But, don't let the facts get in the way of your self-righteous outrage. By all means spout off...
5.11.2006 6:31pm
Medis:
Redman,

That is the information that appears on your phone bill.

DJ,

I admit to be confused by your comments. If the story is accurate, the NSA wants call records for everyone, whether or not they have been party to a communication with a known terrorist.
5.11.2006 6:33pm
uh clem (mail):
What is being collected is a record of what phone calls have been made (or perhaps even attempted), not the content of the actual calls

Yes, that is the piece of information that dribbled out today, over the strenuous objections of the administration. The next logical question, given the fact that they've been hiding this for several years is: what else are they doing? And what else are they hiding?

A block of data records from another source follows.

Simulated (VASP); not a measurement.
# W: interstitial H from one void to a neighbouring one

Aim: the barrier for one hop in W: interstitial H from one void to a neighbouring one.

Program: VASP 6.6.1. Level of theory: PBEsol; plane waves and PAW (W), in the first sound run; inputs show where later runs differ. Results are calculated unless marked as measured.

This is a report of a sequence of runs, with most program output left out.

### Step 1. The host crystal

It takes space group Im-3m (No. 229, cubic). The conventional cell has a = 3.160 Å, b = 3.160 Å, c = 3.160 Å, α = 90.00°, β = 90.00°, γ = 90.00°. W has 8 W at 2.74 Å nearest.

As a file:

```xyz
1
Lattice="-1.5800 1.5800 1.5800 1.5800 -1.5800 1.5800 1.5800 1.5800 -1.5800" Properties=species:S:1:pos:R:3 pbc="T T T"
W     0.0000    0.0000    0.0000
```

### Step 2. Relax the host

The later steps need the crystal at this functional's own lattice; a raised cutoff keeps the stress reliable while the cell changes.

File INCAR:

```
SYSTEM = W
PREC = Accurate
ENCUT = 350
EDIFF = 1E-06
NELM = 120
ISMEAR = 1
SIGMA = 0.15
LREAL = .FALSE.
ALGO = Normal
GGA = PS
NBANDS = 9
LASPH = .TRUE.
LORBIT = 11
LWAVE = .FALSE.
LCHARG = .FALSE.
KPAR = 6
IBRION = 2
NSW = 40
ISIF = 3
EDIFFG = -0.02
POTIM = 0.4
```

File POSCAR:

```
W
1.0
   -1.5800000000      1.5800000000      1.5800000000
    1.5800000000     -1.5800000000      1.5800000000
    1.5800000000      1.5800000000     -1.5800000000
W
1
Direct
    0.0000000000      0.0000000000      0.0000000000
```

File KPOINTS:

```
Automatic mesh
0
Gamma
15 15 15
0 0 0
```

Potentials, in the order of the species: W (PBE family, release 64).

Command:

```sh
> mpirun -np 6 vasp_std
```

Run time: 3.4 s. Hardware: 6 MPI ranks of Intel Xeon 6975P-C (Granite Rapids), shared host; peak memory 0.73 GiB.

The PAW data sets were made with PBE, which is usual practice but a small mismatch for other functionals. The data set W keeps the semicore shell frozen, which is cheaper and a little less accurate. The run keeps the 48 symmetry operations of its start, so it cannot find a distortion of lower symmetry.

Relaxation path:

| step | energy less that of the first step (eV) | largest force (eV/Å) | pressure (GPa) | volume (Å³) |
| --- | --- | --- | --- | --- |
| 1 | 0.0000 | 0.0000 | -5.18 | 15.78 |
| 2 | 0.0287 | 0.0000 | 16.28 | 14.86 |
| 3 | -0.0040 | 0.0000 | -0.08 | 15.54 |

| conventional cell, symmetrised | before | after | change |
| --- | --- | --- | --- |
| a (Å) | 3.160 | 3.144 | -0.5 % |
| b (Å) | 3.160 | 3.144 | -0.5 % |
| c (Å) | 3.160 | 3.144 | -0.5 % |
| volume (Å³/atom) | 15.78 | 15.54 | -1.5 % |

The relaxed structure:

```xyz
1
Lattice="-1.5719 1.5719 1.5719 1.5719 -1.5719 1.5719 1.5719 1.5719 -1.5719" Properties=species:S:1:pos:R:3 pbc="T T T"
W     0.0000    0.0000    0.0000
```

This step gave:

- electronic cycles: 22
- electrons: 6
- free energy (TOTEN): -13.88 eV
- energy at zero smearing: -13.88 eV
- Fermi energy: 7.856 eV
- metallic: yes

Until the administration comes clean and starts leveling with us (or at least congressional oversight committees) I'm going to assume the worst. Anyone who trusts them at their word at this point is a thrice-fooled perma-fool.
5.11.2006 6:41pm
DJ (mail):
Yeah, Medis, that sums it up. The question I was addressing was whether the President got it right when he said the feds weren't mining personal information of millions of innocent Americans. And my point is that aggregating data of people who make phone calls to known terrorists is hardly data-mining innocent Americans' personal information. The NSA is not keeping track of the phone calls I make to my wife. But (from reports) it is monitoring spikes in calls to Al Qaeda. Isn't terrorist chatter the kind of information we want the government to know about?
5.11.2006 6:45pm
Elais:
I can understand tracing calls by known terrorists. But it appears they are collecting all this information and then looking for 'patterns of terrorism'. What terroristic patterns are they looking for? What, exactly, is the red flag that indicates terrorist activity? Making dozes of calls to a mosque? What is to stop the President or anyone else from compiling a massive database that does contain personal information?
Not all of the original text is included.